Have you ever thought of opening your own restaurant? Do you sometimes wonder “Wow! These eateries earn a lot” and then wished to start one of your own? Do you find yourself doing the math of the daily earnings of the restaurants? If the answer to any one of these is yes, you are in the right place.
The old saying, “all that glitters is not gold” is aptly applicable to the restaurant business. The restaurant industry in the last decade has experienced exceptional growth. The demand for eating out or ordering in has risen exponentially with the change in eating and cooking patterns of the urban Indians and rise of the nuclear families. In addition, online delivery services like Zomato, Swiggy, Food Panda, etc. have further added to the demand. While there is an indefinite increase on the demand side, the supply of new restaurateurs still remains limited given the regulatory barriers put in place by the government.

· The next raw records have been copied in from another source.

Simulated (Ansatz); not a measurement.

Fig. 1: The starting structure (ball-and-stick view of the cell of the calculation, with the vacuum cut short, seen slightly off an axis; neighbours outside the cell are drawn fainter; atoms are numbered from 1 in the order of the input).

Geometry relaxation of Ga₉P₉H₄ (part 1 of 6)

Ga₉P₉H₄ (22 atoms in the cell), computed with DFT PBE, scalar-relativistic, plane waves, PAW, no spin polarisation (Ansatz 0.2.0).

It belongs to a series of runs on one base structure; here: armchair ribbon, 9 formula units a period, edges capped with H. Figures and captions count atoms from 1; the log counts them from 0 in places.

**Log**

A potential restauranteur ideally figures out the type of restaurant to open, its ambience, menu, location, investment sources, and the marketing plan. There is a long list of more such things an entrepreneur might want to plan for. However, none of these matter if first and foremost the restaurateur is not prepared to apply for dozens of licenses and permits that are needed.
One has to acquire licenses from the government to run a restaurant business in India. The rules are different in every locality. There is no specific limit on the number of documents that might be required and the time needed to get them. A minimum of seven licenses are definitely needed, they are:
1. Food Safety License
A necessity for all restaurants, this is the primary and the most important license for setting up a restaurant. Going forward, this license provides every restaurant with a unique 14-digit registration number.
2. Eating House License
3. Health License
This is an assurance done by the health department to ensure no apprehensions regarding health concerns at the restaurant.
4. Shops and Establishment License
This is a city-specific license that is needed to register your restaurant under the Shops and Establishment Act applicable in the locality.
5. Certificate of Environmental Clearance
6. Signage License
Even for marketing your restaurant you need to seek permission from the esteemed government through this license. This is a license asking for allowance to use posters and other publicity techniques to reach out to customers.
7. Fire Safety License
Even though these seven licenses seem not a lot for getting permissions. The catch here is that for every license, you need to have pre-permits and documents ready. Delhi and Mumbai are known to be the easiest cities for opening businesses in terms of getting licenses. But, in Delhi itself, one needs around 57 documents. This also involves multiple coordination with different government departments, water dept, electricity dept, fire safety dept, etc.
Separately, there are Lift Clearance Licenses, Music License and Liquor License which are optional to get. The ‘ease’ of entering this industry isn’t so easy. And that is why more and more owners prefer starting an unorganized sector restaurant than to spend money, time and energy in getting these permits from multiple government offices. As per 2017 statistics, the Indian restaurant Industry had more than 1.5 million eateries, out of which only 3000 were in the organized sector.
While most of the world is going digital and our government is also trying to create a ‘digital India’, it is nothing but funny that the restauranteurs have to roam in and out of the government offices for submission of documents and getting these licenses.
The Food License which is obtained by the FSSAI recently moved its operation online. However, it is only the signing up procedure that happens digitally. Later on, the filled online form has to go in hardcopy by the restauranteur to the State Authority. Similar procedures are followed for Eating House License, Shops and Establishment License, etc.
The trade barriers and license raj are a menace to the potential restauranteurs. What becomes the cherry on the cake is the cost that is involved. The cost of obtaining these licenses varies, depending on the size of the venture. It can be anywhere between 18,000 to two lakh rupees and that is without ‘baksheesh’.
If the government really wants to promote the ‘ease’ of doing business, it must do away with it acting as a deterrent and permit-giver. This doesn’t promote the presence of a fair and efficient market. Of course, checks on health and fire hazard are advisable, but making it a bureaucratic process is not!
The opinions expressed in this essay are those of the authors. They do not purport to reflect the opinions or views of CCS.